Warm water reaches the base of Totten Glacier. Image: NASA.
Warm water reaches the base of Totten Glacier. Image: NASA.

    Is it possible for the news about global warming to get worse? The answer to that question, as it turns out, is yes.

    A study that raises new concerns about sea-level rise found that two seafloor gateways or "troughs" could allow warm ocean water to reach the very base of the Totten Glacier in East Antarctica. Research about the findings was published March 16 in Nature Geoscience. Here is the rundown:

    Totten Glacier: Totten Glacier's ice shelf is approximately 93 miles (150 kilometers) long and 18 miles (30 kilometers) wide. It is described by NASA as East Antarctica’s largest and most rapidly thinning glacier.

    The research: Data was collected during five Antarctic field campaigns using aircraft equipped to analyze the ice and seafloor in regions that even icebreakers are unable to reach, according to the University of Texas.  
    Scientists from around the world took part in the research, including the University of Texas Institute for Geophysics, the ICECAP (International Collaboration for Exploration of the Cryosphere through Aerogeophysical Profiling) project, NASA and scientists in Europe and Australia.
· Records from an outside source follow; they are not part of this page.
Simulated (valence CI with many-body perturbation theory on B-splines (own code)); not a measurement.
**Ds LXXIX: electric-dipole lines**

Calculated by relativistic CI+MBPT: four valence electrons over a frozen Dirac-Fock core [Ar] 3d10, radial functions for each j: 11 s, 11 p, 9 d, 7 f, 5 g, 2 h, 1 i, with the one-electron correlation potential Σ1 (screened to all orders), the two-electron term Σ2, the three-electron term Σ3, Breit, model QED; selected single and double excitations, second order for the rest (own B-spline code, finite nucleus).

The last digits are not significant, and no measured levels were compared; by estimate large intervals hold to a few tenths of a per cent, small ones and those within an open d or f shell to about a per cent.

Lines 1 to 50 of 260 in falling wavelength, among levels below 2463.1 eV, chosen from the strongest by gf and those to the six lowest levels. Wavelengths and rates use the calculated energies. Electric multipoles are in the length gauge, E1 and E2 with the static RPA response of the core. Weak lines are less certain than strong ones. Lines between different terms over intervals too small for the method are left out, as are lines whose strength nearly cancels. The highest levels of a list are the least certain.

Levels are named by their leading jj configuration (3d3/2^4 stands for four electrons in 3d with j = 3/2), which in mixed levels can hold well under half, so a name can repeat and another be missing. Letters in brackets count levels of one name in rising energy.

    What they found: Warm ocean water could reach the glacier's base through two "seafloor gateways," according to the University of Texas.
    Scientists don’t know how long it will take for the Totten Glacier to collapse, and research on that question is ongoing.  As it is, the Intergovernmental Panel on Climate Change has predicted that the global sea level will rise 7 to 23 inches by 2100 -- but the panel admitted that this prediction did not account for melting ice sheets, according to the National Oceanic and Atmospheric Administration. 

    Why it matters: Totten Glacier drains enough ice from the East Antarctic Ice Sheet to raise global sea levels by about 11 feet (3.5 meters), scientists say. This new research helps scientists understand why the glacier is thinning. It also raises questions about how this will affect sea level rise. A researcher from Imperial College London said that destabilization of Totten Glacier could make ice inland vulnerable as well.   

    Is it irreversible? It may soon be, according to the University of Texas, “unless atmospheric and oceanic conditions change so that snowfall outpaces coastal melting."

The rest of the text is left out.